Her frustration momentarily forgotten, she asks "Are you okay?" The next five minutes will tell me. Thankfully, pseudo-ephedrine hasn't lost it's punch, and within ten minutes, I'm able to breathe again. Senseless cats and burning weed be damned, I needed fresh air. Foggy weather and no moon out, it's just me and the midnight traffic.

I'm small, fading to insignificance, dragging this whole sordid arrangement with me. Politics, social engineering, it's a can of pre-fab contradictions, and I wish I could just put it down. But even if I try, I can always feel the fingers on spine, the whisper in my ear. Like a Rorschach blot, once you see the image, it never goes away no matter how many times to blink or rub your eyes, look away, shake your head.

Fidget's roommate can't sleep, but his obsession is observation, scientific pursuit. He's out on the telescope most nights. Not tonight though, too foggy.

I go back to bed, curl up. Fidget curls up next to me, argument forgotten, the cold war over.

Tuesday, March 20, 2012


The miracle of technology, it's said, brings people together. If anything, I've seen, it tears us apart. It exposes us, again and again, to our own personal anathemas. People and ideas we'd rather didn't exist, or at the very least, never spoke to us. No firm ground, no rarefied air.

I wonder if you still read this. I know, I've said it before that I'm getting ready to be rid of this thing. This... leftover from my old years, when I was a different person, in a different place, a different time. But that's just it, isn't it? I was still looking back then. I was still trying to figure things out, finding my place in the world one bit at a time. There was something intimately sexual about a person, blind to humanity, fumbling about in the dark. You could just... interpose yourself, and my hands would find you. Because, quite simply, you wanted to be found. Again and again.

I wonder if it's still that way for you. Whereas I was just trying to keep my head above water, you were trying your hardest to stay in the pool. Our ideas for morality had never landed at your shores, and it made everything you did seem strange, almost chaotic, in a beautiful, almost erotic, kind of way.

I wonder if you still read this, because I'm not the seeker I used to be. I'm not blindly groping, but rather traveling with one eye open. I found bits and pieces of myself, spread about from one crises to the next, but you left no footprints. I can close my eyes and catch a half-remember scent or witty comment, but there were no footprints and no paper trails. You were a ghost in the world presented to me. You didn't want to be found here, where you could be judged.

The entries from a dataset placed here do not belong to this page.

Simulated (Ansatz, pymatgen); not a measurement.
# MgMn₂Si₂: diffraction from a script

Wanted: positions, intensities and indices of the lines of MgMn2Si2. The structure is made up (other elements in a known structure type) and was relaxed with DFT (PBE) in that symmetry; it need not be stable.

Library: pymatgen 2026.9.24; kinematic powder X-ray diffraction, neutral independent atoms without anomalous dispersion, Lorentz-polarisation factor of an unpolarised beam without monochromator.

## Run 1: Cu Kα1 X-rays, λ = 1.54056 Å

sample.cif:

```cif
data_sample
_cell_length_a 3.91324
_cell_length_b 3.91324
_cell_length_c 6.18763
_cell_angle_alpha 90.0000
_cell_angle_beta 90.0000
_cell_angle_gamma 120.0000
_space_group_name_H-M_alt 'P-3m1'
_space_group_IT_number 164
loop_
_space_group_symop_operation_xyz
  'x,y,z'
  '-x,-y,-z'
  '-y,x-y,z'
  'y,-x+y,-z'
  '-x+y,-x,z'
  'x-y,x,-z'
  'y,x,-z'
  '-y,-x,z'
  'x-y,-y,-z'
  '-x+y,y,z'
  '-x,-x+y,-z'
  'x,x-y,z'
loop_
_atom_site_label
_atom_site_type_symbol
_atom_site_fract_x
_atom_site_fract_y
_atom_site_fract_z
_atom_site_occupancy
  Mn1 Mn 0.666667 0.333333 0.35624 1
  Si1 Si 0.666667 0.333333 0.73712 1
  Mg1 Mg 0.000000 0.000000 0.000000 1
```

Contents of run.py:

I'm an author now. I was before, but never like this. Completely free to produce whatever I wished. I've finished a story. That's something I never thought I would do - finish what I started. That's destination talk, when you were always more interested in the journey, in the experience. I'm going to publish my first story soon, as my own publisher. It's a pretty mature story, but I think you'd like it. It's believable because it's not the world I grew up in, dictated by morals and rules. It's believable because as I was writing it, I thought about you and the others, how you would all behave in a room together. It's believable because morality isn't something that can be laid out in a sentence, or even a book.

It's difficult being a lover again, not because I don't know what to do, but rather because I know what's going to happen in the future. You told me yourself, being out of it was like freedom, not because you didn't love the person, but because their paths determined where you could, and couldn't go. You taught me to have fun in the present, and I wonder if you still do. So much has changed. I wonder if you've forgotten?